The key meta-insight: distributed consistency is not one problem — it's a SPECTRUM of problems, each solvable with known techniques. The engineer's job is to identify where on the spectrum each piece of data lives, and apply the right tool. Most real systems don't live at a single point on the spectrum — they use different consistency levels for different data, chosen based on the correctness requirements and performance constraints of each piece.
When you hear "we use eventual consistency" in an interview or design review, the right follow-up is: "for which data, and what conflict resolution strategy?" The answer reveals whether the speaker truly understands the system they're building.
These are the questions that separate senior engineers from juniors in system design interviews. Each one maps directly to a concept from this lesson.
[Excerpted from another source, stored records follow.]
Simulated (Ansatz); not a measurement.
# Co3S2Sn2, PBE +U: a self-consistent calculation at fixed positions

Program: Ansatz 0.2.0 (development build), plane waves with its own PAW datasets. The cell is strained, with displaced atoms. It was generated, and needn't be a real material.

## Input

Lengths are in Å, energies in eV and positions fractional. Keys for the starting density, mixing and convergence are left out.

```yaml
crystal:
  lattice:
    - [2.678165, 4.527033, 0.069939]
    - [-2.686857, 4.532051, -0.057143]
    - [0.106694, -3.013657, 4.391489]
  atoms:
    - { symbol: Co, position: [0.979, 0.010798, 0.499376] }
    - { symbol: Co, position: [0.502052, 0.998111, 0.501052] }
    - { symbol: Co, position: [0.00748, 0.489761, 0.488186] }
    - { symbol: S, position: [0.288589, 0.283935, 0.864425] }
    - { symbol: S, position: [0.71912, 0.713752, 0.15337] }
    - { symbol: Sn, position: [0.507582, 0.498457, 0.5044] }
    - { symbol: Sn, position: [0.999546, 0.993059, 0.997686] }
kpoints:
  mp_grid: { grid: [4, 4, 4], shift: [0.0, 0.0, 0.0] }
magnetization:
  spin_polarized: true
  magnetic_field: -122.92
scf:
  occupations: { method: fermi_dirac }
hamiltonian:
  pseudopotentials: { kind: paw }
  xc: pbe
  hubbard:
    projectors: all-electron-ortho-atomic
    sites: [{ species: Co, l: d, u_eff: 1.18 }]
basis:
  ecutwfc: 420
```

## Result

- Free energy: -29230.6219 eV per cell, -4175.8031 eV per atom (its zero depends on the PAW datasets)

For replication fundamentals: DDIA Chapter 6: Database Replication
If this lesson sparked your interest, here are the primary sources. Each paper/book is foundational — they're the papers that everyone in distributed systems has read.
| Source | Topic | Why Read It |
|---|---|---|
| Burckhardt, MSR 2014 | This monograph | The formal foundations — everything in this lesson comes from here |
| Shapiro et al., INRIA 2011 | "A Comprehensive Study of CRDTs" | The definitive CRDT catalog with 12+ data types and proofs |
| Lamport, 1978 | "Time, Clocks, and Ordering" | Happens-before relation, logical clocks — the foundation of event graphs |
| Brewer, 2000 / Gilbert & Lynch, 2002 | CAP Theorem | Original conjecture (Brewer) and formal proof (Gilbert & Lynch) |
| Kleppmann, DDIA Ch 5-9 | Distributed data | Practical perspective on everything formalized here |
| System | CRDTs Used | Why |
|---|---|---|
| Redis (CRDB) | Counter, Set, Register, Sorted Set | Active-active geo-replication across datacenters |
| Riak | Counter, Set, Map, Register, Flag | Leaderless key-value store; CRDTs replace read-repair |
| Apple Notes | RGA (Replicated Growable Array) | Offline-first editing on iOS/macOS; sync on reconnect |
| Figma | Custom operation-based CRDTs | Real-time collaborative design; conflict-free shape edits |
| SoundCloud | Riak CRDTs for counters | Play counts and like counts across global CDN |
| Bet365 | Riak CRDTs for session data | Active-active across 3 datacenters; must never lose a bet |
| League of Legends | Riak CRDTs for player state | 75M+ players; game state must survive datacenter failures |
The CRDT field has exploded since Burckhardt's 2014 monograph. Key developments:
| Development | Year | Significance |
|---|---|---|
| Automerge (Kleppmann et al.) | 2019-2024 | General-purpose CRDT library for JSON documents. Powers local-first apps. |
| Yjs (Yata CRDT) | 2019 | High-performance CRDT for text editing. Used by many collaborative editors. |
| Pure operation-based CRDTs | 2017 | Eliminate need for reliable broadcast; operations carry full causal context. |
| Server-side CRDTs (Redis CRDB) | 2020 | CRDTs deployed in database engines, not just application code. |
| Local-first software (Ink & Switch) | 2019 | Movement toward offline-capable apps using CRDTs as the sync primitive. |
CRDTs are powerful, but they are not a universal solution. Understanding when they break down is as important as knowing how they work.
| Limitation | Why It Happens | Alternative |
|---|---|---|
| Metadata growth | OR-Set tags, version vectors, tombstones accumulate over time | Periodic garbage collection (requires coordination — ironic) |
| No invariants | CRDTs guarantee convergence but NOT that invariants hold during convergence. A "stock count" PN-Counter can go negative. | Application-level validation after merge |
| Semantics mismatch | Some operations don't commute naturally. "Set balance to $100" from two replicas isn't meaningful as a CRDT. | Transform to commutative operations: "add $10" instead of "set $100" |
| Complex data | Lists, trees, and graphs have order-dependent operations that are hard to make conflict-free | Specialized CRDTs (RGA for lists, TreeDoc for trees) — complex and expensive |
| Privacy/access control | CRDTs assume all replicas are trusted. In peer-to-peer settings, untrusted nodes could inject bad operations. | Authenticated CRDTs (research frontier) |
The rule of thumb: CRDTs are for data where "all concurrent operations should be applied" is the right semantics. Counters (count everything), sets (add everything), text (keep all edits). They are NOT for data where operations must be mutually exclusive (seat booking, account overdraft protection).